Egypt and Syria attempted to regain the territory under
Israeli occupation by force. Their armies launched a
joint attack the Syrian forces attacking
fortifications in the Golan Heights and the Egyptian
forces attacking fortifications around the Suez Canal and
on the Sinai Peninsula. The troops inflicted heavy
casualties on the Israeli army. After three weeks of
fighting, however, and resupplied with ammunition by a
large-scale U.S. airlift operation, the IDF pushed the
forces back beyond the original lines.
Background
This battle was part of the Arab-Israeli conflict, a
conflict which has included many battles and wars since
1948. In the Six-Day War in June 1967, Israel had
occupied the Golan Heights in the north and the Sinai
Peninsula in the south, right up to the Suez Canal.
In the years following that war, Israel erected lines of
fortification in both the Sinai and the Golan Heights. In
1971, Israel spent $500 million fortifying its positions
on the Suez Canal, a chain of fortifications and gigantic
earthworks known as the "Bar-Lev Line", named
after Israeli general Haim Bar-Lev. After the
overwhelming victory against the massed Arab armies in
1967, and having emerged undefeated from the three-year
long War of Attrition with Egypt in the south and several
border incidents with Syria in the north, the Israeli
leadership had grown somewhat complacent. Flush with a
sense of their own overwhelming military superiority,
they failed to recognize the aggressive effort made by
their enemies, Egypt in particular, to rearm and
reorganize their armies into a far more disciplined
fighting force that could challenge the IDF.

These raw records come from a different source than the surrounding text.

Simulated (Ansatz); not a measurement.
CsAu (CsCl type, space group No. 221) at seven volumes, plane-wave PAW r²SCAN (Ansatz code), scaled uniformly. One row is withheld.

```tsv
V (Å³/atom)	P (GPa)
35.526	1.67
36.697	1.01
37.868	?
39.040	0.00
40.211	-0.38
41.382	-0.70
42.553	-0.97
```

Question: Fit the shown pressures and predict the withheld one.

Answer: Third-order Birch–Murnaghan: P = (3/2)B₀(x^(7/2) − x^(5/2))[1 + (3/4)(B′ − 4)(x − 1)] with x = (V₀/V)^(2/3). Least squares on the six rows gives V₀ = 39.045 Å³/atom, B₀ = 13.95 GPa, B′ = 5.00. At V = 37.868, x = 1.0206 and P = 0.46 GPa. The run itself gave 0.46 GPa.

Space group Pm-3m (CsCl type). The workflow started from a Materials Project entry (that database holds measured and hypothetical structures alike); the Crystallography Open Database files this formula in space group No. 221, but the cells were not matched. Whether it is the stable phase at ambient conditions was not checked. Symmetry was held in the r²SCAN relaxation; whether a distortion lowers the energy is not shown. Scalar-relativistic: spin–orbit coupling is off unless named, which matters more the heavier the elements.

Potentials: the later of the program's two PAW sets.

In 1971 Anwar Sadat stated that if Israel were to
unilaterally withdraw from all land it conquered during
the 1967 war, Egypt would consider a comprehensive
ceasefire or truce. Israel was reluctant to withdraw from
so much territory without any guarantee of a peace treaty
from Egypt and, at that time, with no chance at all of a
peace treaty with any of its Arab neighbors. In response,
in 1972 Anwar Sadat publicly stated that Egypt was
committed to going to war with the State of Israel, and
that they were prepared to sacrifice one million Egyptian
soldiers. From the end of 1972 Egypt began a concentrated
effort to build up its forces, receiving MiG-23s,
SAM6s6s, RPG-7s and especially the 'Sagger' ATGM
(Anti-tank Guided Missile) from the Soviet Union) and
improving its military tactics.
In 1972 and 1973 Sadat publicly declared again that Egypt
would go to war with Israel unless it unilaterally
withdrew from all the territory it conquered in 1967. In
1973 Sadat went on a diplomatic offensive to convince
African nations, European nations and the Soviet Union to
back his war against Israel. Since the Soviet Union was
trying to better relations with the US through d?tente,
the Soviet Union refused to accede to Sadat's demands for
yet more weapons and public backing for a war against
Israel. In response, Sadat expelled some 20,000 Soviet
advisers from Egypt.
In an interview published in Newsweek (April 9, 1973),
Sadat again threatened war with Israel. However, as this
threat had been repeated many times since 1971, the
Israeli military did not take it seriously. Blinded by
the success of the Six-Day War, the Israeli civilian
leadership and military intelligence were unable to treat
the possibility of an Arab attack seriously. Several
times during 1973, the Arab forces conducted large-scale
exercises that put the Israeli army, the Israel Defence
Forces (IDF), on the highest level of alert, only to be
recalled a few days later. The Israeli leadership already
believed that if an attack took place, the Israeli Air
Force would be able to repel it easily and now
they became increasingly convinced that the attack would
simply not take place.
Most analyses of the Egyptian intentions in the war
assume that they involved the reconquest of all or most
of the Sinai, which was indeed the publically stated
objective. However, certain Egyptian writers later
maintained that Sadat's instructions to his generals were
only to capture a strip of a few kilometers wide on the
east side of the Suez Canal. As Israeli military
archives, and Egyptian documents captured by Israel
during the war, started to become available, a number of
Western historians have begun to support this version.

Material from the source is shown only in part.